The Mk3, despite its limitations in a practical sense, is a much more usable buy. If you pack light and want to take it on a European road trip, you can feel pretty reassured it’ll get you there – and in more comfort than the Mk1. A tidy one is probably a good investment and you’ll love every minute behind the wheel.

If you gave this reviewer £5,000 and told him to buy a Mk1 or Mk3 Toyota MR2? I’ll take the original, thanks.

Pub factToyota, MR2, review, Mk1, Mk3, Series 1, Series 3, buying guide, Retro Road Test

The third-generation model we tested here was actually one of the last off the production line. One of 300 special editions, it’s badged ‘TF300’ and would have cost £18,015 when new in 2006. Each model came with custom leather and Alcantara upholstery, a twin sports exhaust and a dedicated vehicle number stitched into the seats.

Ford Focus RS

Ford Focus RS Mk1: Retro Road Test

Ford Focus RSEven today, few family cars drive better than the original 1998 Ford Focus. With its clever Control Blade rear suspension, this humble hatchback out-handled some sports cars.

Opinions of the first Focus RS, however, are more mixed. Launched in 2002, some rate it as one of the greatest hot hatches ever. Others, meanwhile, dismiss it as a torque-steering tearaway.

We borrowed Focus RS number 0001 of 4,501 cars made fresh from Ford’s heritage fleet to discover who is right about this controversial fast Ford.

Mitsubishi EvoWhat are its rivals?

The Focus is a front-wheel-drive hatchback, yet its two most obvious rivals the Mitsubishi Lancer Evo (pictured) and Subaru Impreza WRX – were four-wheel-drive saloons. Both offer more power and are cheaper to buy second-hand. However, neither will appreciate in value like the limited-edition Ford.

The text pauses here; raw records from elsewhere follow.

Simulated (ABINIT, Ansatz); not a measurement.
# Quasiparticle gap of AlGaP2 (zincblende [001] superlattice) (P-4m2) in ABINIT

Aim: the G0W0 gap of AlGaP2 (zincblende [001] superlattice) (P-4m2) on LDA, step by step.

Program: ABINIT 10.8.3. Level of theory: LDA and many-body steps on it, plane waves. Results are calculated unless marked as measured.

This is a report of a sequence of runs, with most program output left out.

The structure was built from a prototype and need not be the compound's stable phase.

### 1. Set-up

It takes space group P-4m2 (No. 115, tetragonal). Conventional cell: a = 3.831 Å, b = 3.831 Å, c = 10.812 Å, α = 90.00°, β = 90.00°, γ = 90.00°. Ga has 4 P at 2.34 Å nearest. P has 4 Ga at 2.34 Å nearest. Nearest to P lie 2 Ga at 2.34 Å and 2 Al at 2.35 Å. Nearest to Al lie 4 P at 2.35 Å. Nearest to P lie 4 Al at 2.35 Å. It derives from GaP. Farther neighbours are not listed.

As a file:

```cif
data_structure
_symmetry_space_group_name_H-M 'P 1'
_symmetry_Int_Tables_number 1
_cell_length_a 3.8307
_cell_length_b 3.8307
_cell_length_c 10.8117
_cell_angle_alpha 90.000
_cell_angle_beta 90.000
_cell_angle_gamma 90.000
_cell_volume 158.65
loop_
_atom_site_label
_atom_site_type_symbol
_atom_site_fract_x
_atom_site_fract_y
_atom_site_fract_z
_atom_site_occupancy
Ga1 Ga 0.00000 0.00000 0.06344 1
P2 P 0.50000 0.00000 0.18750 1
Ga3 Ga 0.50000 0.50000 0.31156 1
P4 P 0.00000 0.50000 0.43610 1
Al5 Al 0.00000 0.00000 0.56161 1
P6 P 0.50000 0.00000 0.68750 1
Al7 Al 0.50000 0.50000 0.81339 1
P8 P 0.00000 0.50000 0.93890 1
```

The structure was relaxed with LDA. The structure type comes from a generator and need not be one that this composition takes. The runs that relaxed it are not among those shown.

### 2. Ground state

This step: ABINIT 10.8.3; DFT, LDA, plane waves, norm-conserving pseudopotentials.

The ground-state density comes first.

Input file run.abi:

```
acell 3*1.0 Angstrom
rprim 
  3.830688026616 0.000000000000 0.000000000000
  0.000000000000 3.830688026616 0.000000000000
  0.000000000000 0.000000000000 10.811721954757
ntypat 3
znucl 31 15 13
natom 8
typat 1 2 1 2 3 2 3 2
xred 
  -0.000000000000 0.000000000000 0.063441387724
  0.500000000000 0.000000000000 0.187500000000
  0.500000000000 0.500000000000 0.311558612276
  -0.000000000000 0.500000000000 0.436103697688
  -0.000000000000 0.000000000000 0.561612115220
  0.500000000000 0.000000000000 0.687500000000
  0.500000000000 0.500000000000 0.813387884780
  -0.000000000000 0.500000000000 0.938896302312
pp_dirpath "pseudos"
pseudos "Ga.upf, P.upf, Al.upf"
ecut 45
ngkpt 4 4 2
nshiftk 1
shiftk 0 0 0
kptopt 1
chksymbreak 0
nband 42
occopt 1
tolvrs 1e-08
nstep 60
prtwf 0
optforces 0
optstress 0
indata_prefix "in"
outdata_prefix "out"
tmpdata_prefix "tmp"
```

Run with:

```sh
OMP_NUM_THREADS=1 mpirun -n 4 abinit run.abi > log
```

Fancy something more civilised? Consider the Audi S3 or Volkswagen Golf R32. These four-wheel-drive Germans outgun the Focus in terms of horsepower, but not driving excitement.

Ford Focus RSWhat engine does it use?

The Ford’s 2.0-litre turbocharged engine drives through a five-speed manual gearbox Peak power of 212hp arrives at 5,500rpm, with torque of 229lb ft from a useful 3,500rpm. The 0-60mph dash takes 5.9sec and top speed is 143mph.

To tame those rampant horses, Ford used a Quaife torque-biasing differential. It works by diverting twist-action to the opposite front wheel if wheelspin is detected, improving traction and agility – at the expense of some refinement. And on that topic…

Ford Focus RSWhat’s it like to drive?

That mechanical front diff is essentially a sticking plaster – a solution to the absence of four-wheel drive. But it defines the character of the RS more than any other component, giving it an appetite for corners that’s positively ravenous.

Find a B-road and car turns in with eager immediacy, the wheel writhing between your palms. Then the diff starts to bite, hauling it around radii like an arm hooked around a lamp post. It’s pointy, purposeful and, yes, focused.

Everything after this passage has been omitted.